Ford Motor Company has long been an icon of American success in the automobile industry. It was, and has been, a company that people equate with quality, reliability and pride in being made in the USA. For decades Ford had been one of the top manufacturers and sellers of automobiles, but at the beginning of the 1980s foreign auto imports, specifically Japanese automakers, began arriving and scooping up market share. Facing its new competitors Ford embraced Total Quality Management.

It was a business philosophy created by W. Edwards Deming, and for a time it was quite beneficial and lucrative for Ford. As years passed and the people who championed TQM retired or moved on, the quality at Ford slowly began to erode. By the mid 1990s Ford was beginning to experience problems such as the rollover issues with its Explorer model, and with Firestone tire recalls that exacerbated problems even further. Once again the automaker was in a situation to reassess its business practices, and in doing so Ford embraced Six Sigma.

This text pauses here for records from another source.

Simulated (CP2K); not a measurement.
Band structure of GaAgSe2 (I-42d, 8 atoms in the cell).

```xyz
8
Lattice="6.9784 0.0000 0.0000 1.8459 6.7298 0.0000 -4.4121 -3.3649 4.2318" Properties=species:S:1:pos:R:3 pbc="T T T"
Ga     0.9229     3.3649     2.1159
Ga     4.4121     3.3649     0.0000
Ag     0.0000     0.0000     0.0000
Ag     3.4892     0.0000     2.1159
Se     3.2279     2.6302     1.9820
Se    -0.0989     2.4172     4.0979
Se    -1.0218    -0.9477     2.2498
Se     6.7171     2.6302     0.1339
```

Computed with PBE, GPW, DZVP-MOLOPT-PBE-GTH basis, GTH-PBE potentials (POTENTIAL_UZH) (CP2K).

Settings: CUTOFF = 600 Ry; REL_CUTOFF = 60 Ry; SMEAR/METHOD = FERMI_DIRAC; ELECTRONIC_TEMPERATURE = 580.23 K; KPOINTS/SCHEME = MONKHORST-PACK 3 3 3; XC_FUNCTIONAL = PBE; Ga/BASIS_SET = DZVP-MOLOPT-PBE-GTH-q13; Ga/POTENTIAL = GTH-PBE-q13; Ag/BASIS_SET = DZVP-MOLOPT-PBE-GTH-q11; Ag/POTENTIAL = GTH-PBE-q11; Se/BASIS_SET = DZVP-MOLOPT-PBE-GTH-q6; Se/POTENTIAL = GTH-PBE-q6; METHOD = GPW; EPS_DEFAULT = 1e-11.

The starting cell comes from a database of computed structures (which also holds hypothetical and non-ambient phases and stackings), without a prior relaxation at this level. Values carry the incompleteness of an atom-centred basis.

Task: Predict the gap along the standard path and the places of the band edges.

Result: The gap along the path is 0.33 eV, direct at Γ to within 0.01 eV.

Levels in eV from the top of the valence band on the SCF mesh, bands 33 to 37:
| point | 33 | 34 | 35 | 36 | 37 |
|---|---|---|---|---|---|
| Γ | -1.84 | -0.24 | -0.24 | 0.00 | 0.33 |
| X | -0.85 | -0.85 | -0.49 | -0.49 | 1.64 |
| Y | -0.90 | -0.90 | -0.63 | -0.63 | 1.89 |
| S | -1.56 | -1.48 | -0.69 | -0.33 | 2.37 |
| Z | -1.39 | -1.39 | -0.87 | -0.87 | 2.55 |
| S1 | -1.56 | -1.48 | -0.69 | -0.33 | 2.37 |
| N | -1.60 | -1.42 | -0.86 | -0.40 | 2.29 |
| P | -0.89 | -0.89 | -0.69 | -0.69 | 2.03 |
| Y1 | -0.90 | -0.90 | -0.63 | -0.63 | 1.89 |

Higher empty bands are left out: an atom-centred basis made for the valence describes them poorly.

Six Sigma gained prominence as a business philosophy when introduced by Jack Welch Jr. of General Electric in the 1990s. It is a quality-control method for increasing efficiency and reducing errors to 3.5 defects per million operations, and is substantially more structured and profit driven than TQM has been in the past. Using Six Sigma successfully means there is an improvement of a company’s processes by 70 percent, and the ability to produce $250,00 per Black Belt project. Ford clearly recognized the potential for growth using such remarkable strategies outlined by the system, and has since gone on to marked increases in profitability and consumer satisfaction.